In the spring garden

In the spring garden

I woke in pain after a restless night, and too little sleep; my arthritis feeling like someone carelessly shoved gravel between my vertebrae, the pain a column reaching into my head and manifesting as an horrific headache. I took my time waking up, feeling groggy and dissatisfied, armed with grim resolve not to allow the pain to ruin my moment, my day, or my experience of life. I feel discontent. I feel angry – with myself? With my pain? With the content of my dreams? I don’t know. Hurting ‘mindfully’ isn’t my favorite experience, frankly.  It hurts. lol.

“Where does discontent start? You are warm enough, but you shiver. You are fed, yet hunger gnaws you. You have been loved, but your yearning wanders in new fields. And to prod all these there’s time, the Bastard Time.”  John Steinbeck

I feel discontented. That feeling didn’t dissipate with my walk to work. I found myself distracted from the moment and wanting very much to suppress the feeling, wish it away, indulge in fantastical daydreams of ‘better things’ – anything at all to avoid acknowledging the feeling of being discontented.  My nerves feel raw, and I’m angry with myself for having this emotion, today.  Am I struggling with this because I am in pain? I have experiences that tell me the lack of sleep and the physical discomfort do have the potential to result in a general feeling of being discontented and disconnected from intimate relationships. Hormonal changes sometimes do it, too.  It is one of my least favorite experiences.  I’m also aware I am tired, and cross, and likely to be facing the world less rationally than would be ideal.

Learning to live more mindfully, and learning to ‘take care of me’ and treat myself well and with compassion seems to necessitate learning to express needs and boundaries explicitly…but learning to do those things at all isn’t quite the same as learning to do them well – I need more practice, frankly.  For now, I often find myself struggling with that – how do I express what feels to me like a profound and obvious sort of need to someone in a way that doesn’t result in an experience wherein they feel defensive, ‘blamed’, or simply don’t understand what I’m getting at? How do I put the focus on the need I am attempting to communicate, and succeed in simply communicating the need without demands, implied obligations, or creating conflict? How do I assert boundaries without hurting feelings? Always with the freakin’ questions, right? 🙂  There’s another piece to learn, too, and it is more difficult – learning to being accepting when a clearly stated need may not be met (or even received well), or a boundary not being respected.  Getting the communication right matters.  The lessons never stop in this particular school; becoming a student of life and love has both benefits and burdens. lol.

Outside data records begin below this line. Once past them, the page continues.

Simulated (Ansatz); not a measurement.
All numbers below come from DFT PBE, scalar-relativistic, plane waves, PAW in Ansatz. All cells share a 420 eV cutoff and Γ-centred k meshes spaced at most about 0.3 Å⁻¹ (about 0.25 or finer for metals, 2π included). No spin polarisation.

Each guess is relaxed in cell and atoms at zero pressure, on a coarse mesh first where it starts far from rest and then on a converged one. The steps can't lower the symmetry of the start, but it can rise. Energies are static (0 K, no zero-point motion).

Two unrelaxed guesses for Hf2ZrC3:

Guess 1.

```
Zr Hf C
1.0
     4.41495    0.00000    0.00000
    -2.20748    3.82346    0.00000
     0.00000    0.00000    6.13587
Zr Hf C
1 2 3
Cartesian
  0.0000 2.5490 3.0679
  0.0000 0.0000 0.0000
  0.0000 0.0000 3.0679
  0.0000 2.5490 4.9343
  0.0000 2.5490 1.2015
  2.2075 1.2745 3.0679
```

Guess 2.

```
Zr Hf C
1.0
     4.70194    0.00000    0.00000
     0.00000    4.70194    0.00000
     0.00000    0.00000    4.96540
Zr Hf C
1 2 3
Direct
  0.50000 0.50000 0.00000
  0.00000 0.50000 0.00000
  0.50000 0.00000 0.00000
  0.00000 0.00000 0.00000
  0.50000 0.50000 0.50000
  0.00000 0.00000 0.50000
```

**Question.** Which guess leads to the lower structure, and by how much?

There was a time in my life – most of it, actually – when I met nearly all my emotional needs through sexual contact. It’s only been the last couple years that I’ve really been developing a different understanding of my needs where things like intimacy are concerned (meaning intimacy as distinct and separate from sex).  I very much want to experience more touch in my every day existence…not sex (ok, more is nice, but it isn’t what I’m talking about, just now).   I specifically mean ‘touch’: hugs, kisses, hand holding, flirty caresses, comforting embraces, sitting closely…every day contact. (I suspect almost everyone these days feels that way, with so much of our emotional connectivity being digital.)  Today is not the day to make decisions about personal challenges, clearly, I’m tired and I hurt way to much to rely on my decision-making where change is concerned. Still, I find myself wondering if putting sex on a back burner completely for a while would make it easier to figure out intimacy…I can’t help shaking my head and almost-laughing at the thought… me, considering putting sex aside for a while? Me? Huh.  I’m not very skilled at intimacy; it requires a level of willingness to be vulnerable, emotionally fearless, and open to the unknown in a relationship that can be pretty intense. I’m only barely learning some basics there, so far.  I’d like to be better at it.  I’d like to be one of those people who easily connects with others, easily experiences compassion for themselves and other people, is kind, and experiences warmth and affection in their relationships as the largest part of their experience. I will keep studying, practicing, learning, and even maintaining a willingness to consider new approaches – I wonder where I will be in 5 years?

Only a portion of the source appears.